Did you know that Sister Rosetta Tharpe would have celebrated her 100th birthday last Friday?

For the uneducated, Rosetta Tharpe is the Grandmother of Rock ‘n Roll, and due to her birthday ticking-over to a triple digits, many are discussing her lasting impact on music, arguing that she is the originator of rock ‘n roll, as Fusion (via A Journal of Music Things) writes.

Tharpe, born twenty years before Elvis and a decade before Chuck Berry (two artists cited as the pioneers of rock ‘n roll) recorded the likes 1939’s ‘This Train’, ‘Down By The Riverside’ of ’44 and 1945’s ‘Strange Things Happening Everyday’, all years before Elvis, Berry and Little Richard begun stirring the rock ‘n roll pot in the 1950s, these recordings founding arguments that she is in fact the first rock ‘n roll artist.

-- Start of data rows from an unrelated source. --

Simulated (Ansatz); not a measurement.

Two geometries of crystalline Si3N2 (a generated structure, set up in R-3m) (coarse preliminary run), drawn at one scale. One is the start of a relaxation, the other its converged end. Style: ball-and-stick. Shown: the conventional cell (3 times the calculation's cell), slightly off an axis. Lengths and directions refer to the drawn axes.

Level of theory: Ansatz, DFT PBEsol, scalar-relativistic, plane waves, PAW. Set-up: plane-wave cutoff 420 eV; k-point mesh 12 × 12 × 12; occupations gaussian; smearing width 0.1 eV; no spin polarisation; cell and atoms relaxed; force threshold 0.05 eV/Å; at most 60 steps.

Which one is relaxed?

An excerpt from the Fusion article speaks of Tharpe as an originating force, “She had a major impact on artists like Elvis Presley,” her biographer Gayle Wald told a documentary film crew. “When you see Elvis Presley singing songs early in his career, I think you [should] imagine, he is channeling Rosetta Tharpe. It’s not an image that I think we’re used to thinking of in rock and roll history. We don’t think about the black woman behind the young white man.”

Naturally, there are many that argue that Tharpe – although utterly brilliant and an incredibly influential musician (especially for women) pertains to a more R&B and blues sound, not rock ‘n roll.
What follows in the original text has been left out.